Lemony Ricotta filled Crepes with Fresh Strawberries

Lemony Ricotta filled Crepes with Fresh Strawberries

Crêpe battercrepe.jpg

3 large eggs

1/2 cup milk

2 tbsp melted butter

1/8 cup water

1/2 cup all purpose flour

1/2 tsp baking powder

1 1/2 tsp sugar

1 tsp vanilla

1/2 pound fresh strawberries, hulled and sliced

Filling

1 lb ricotta (you can use light ricotta if you prefer)

2 eggs beaten

zest and juice of one lemon

1/3 cup sugar

Whisk together eggs, milk, water and butter. Sift together flour and baking powder, add in to wet mixture with sugar. Let sit for an hour.

Make filling by combining all ingredients and thoroughly mixing.

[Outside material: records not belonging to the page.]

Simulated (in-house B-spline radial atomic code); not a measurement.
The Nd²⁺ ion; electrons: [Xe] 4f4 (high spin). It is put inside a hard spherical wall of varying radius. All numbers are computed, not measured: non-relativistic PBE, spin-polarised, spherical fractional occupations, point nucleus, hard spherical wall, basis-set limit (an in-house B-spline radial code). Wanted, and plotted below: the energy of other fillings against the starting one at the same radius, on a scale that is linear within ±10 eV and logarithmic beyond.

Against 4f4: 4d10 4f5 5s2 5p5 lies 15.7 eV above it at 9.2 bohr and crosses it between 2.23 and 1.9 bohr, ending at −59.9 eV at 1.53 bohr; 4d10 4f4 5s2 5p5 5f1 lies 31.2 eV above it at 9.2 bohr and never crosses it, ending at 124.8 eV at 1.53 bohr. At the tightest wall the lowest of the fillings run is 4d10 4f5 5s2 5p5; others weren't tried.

Heat a crêpe pan to medium heat, and grease with some butter. Add batter to pan slowly, about 1/4 cup, and swirl around to coat pan. Cook until bottom is light golden. Flip carefully and cook other side until lightly golden as well. Remove from pan and start process over. Makes about 6 crêpes.

Fill crêpes (you may have some filling remaining) one at a time, rolling each one and placing into a small baking dish. Heat at 350F until filling is warmed through 10 to 15 minutes.

Remove from pan garnish with fresh strawberries, and dust with icing sugar.